The balancing act
iSelect Gold Coast Titans NYC players Anthony Colman and Daniel Schwass are busy bucking the trend surrounding footballers as they balance their emerging rugby league careers with their tertiary studies at Griffith University.
The duo, who are playing in their second year of the National Youth Competition, are undertaking their first year of studies of a Bachelor of Secondary Education.
Anthony, 19, was a regular in the Titans NYC side throughout the 2014 season playing 19 games and his efforts were rewarded when he was named as 18th man in first grade for the final round of the NRL against the Bulldogs.
Despite such a positive season on the field, Colman remains focused off the field as he juggles his university and football commitments with his job as a community and game development trainee at the Titans.
“I have to plan my weeks once I know when we are training and when I'm working and I have to dedicate time to doing my university work to keep on top of it,” he said.
Daniel Schwass, who also works as a game and development trainee for the Titans, is a tall, athletic halfback who has followed a different pathway in his emerging career.
Schwass, 19, was born and raised on the Gold Coast and played his junior football with the Mudgeeraba Redbacks before defecting to the Burleigh Bears for his senior football.
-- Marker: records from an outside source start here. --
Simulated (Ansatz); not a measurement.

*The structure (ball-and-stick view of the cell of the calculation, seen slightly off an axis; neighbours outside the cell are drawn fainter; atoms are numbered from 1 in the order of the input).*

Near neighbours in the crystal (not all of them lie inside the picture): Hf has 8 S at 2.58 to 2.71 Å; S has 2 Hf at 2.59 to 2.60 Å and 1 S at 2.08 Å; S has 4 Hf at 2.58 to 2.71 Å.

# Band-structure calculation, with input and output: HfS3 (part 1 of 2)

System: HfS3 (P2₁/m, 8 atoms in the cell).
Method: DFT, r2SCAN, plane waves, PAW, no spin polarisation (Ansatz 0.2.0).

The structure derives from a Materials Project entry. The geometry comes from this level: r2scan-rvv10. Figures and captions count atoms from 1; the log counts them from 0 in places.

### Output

2014 has been just as fruitful for Schwass who played seven games for the Titans before leading Burleigh to the FOGS COLTS minor premiership and rounding out the season playing in the Queensland Cup.
The importance of having a ‘back up’ plan for those who are pursuing a career in the NRL is highlighted by the statistics that illustrate the average career span of a professional football to be 43 games or just over two seasons.
Jennifer Cross, Player Welfare Manager for the Titans, says the club in accordance with the NRL has implemented rules to ensure that players aren’t left without proper qualifications or a job.
“The NRL have a rule that players must be studying or working at least 24 hours per week to ensure that players are engaged in activities other than rugby league to ensure they are balanced in life,” she said.
Cross spoke of the advantage of an exclusive relationship between the club and Griffith University had on players looking to undertake tertiary studies.
“The Griffith Sports College works with each individual player to ensure their timetable and exams are flexible in terms of their sporting commitments,” Cross said.
In terms of bucking the trend associated with footballers failing to have a ‘back up’ plan, Daniel and Anthony are well on their way to doing that as they prove balancing an emerging professional career with university studies and work can be done.